Grafana with podman kube

9 minutes
January 19, 2023

Background

Since a long time I’m using a containerized version of Munin to monitor some of my devices. But there are many things I cannot do with it and for many new tasks I would need to write at first code, while there are very often more then enough solutions for Prometheus and Grafana.

Until now I only used them for demos of openSUSE Kubic and openSUSE MicroOS at conferences and fairs (like SUSECon19).

So time to modernize my monitoring in my Home Lab and use a containerized Grafana solution on Linux :)

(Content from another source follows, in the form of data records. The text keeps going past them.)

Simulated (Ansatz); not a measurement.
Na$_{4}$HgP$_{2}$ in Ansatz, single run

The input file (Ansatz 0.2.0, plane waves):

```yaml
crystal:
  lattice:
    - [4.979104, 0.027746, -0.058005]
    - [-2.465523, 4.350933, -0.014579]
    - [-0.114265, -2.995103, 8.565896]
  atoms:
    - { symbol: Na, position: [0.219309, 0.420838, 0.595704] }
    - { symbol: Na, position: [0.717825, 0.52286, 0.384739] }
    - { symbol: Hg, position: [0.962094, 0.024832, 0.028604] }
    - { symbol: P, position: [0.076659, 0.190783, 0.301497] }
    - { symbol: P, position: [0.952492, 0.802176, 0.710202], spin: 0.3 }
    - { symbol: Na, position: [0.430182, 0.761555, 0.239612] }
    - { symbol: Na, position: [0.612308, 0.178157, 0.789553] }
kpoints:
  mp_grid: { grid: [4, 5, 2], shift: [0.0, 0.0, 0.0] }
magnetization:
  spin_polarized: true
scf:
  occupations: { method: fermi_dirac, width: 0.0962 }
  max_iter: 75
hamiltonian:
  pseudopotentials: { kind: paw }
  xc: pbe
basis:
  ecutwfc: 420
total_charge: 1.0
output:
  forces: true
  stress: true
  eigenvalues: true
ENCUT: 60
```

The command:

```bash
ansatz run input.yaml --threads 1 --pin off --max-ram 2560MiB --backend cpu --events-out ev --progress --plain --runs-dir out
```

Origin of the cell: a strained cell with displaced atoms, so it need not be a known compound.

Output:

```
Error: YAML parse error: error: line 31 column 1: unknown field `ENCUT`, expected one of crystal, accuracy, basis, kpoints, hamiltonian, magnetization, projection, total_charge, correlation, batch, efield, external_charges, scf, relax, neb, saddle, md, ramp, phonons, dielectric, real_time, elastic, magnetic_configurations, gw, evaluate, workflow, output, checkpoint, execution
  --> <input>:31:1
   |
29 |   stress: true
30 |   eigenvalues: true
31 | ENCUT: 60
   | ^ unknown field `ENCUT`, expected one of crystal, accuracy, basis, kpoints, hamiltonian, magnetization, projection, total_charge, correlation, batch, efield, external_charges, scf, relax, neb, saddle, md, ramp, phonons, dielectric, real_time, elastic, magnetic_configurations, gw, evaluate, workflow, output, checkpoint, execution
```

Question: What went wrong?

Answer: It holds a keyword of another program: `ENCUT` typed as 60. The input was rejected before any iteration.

The Linux OS: openSUSE MicroOS

All my servers are running openSUSE MicroOS, a quick, small environment designed to host container workloads with automated administration & patching. As rolling release distribution the software is always up-to-date. For automated updates transactional-update is used, which makes use of btrfs subvolumes. This allows to have a read-only root filesystem, which get’s updated in the background, so that the running process don’t notice it. If something goes wrong, the new snapshot will be deleted and it looks like as nothing has happend. If the updates applies, the system boots the next time into the new snapshot. If that fails, an automatic rollback to the last working snapshot is done. So no need anymore to spend hours after a broken update to fix the system :D, which saved me already quite some hours. And something which is unique to transactional-update: all changes to /etc will be reverted, too! Normally this is ignored, as this directory is not part of the read-only OS image.

Another advantage of btrfs is, that only the real changes of the update get stored on disk, which is really space efficient. So you can store many old snapshots for rollback or to create diffs between the snapshots, to see what has really changed. So no massive waste of disk space like you have with a A/B partition schema, no hard limit of old snapshots because you have only 2 or 3 partitions for that. The limiting factor is only the size of the disk and the size of the updates. I normally have around ~20 Snapshots on my system. And if they get to big, the system automatcially cleans up and removes enough old ones.

Podman kube

For various features I need Podman as container runtime. Podman comes with a very nice feature: podman pod and podman kube, which uses kubernetes yaml files, at least if they don’t use too advanced features.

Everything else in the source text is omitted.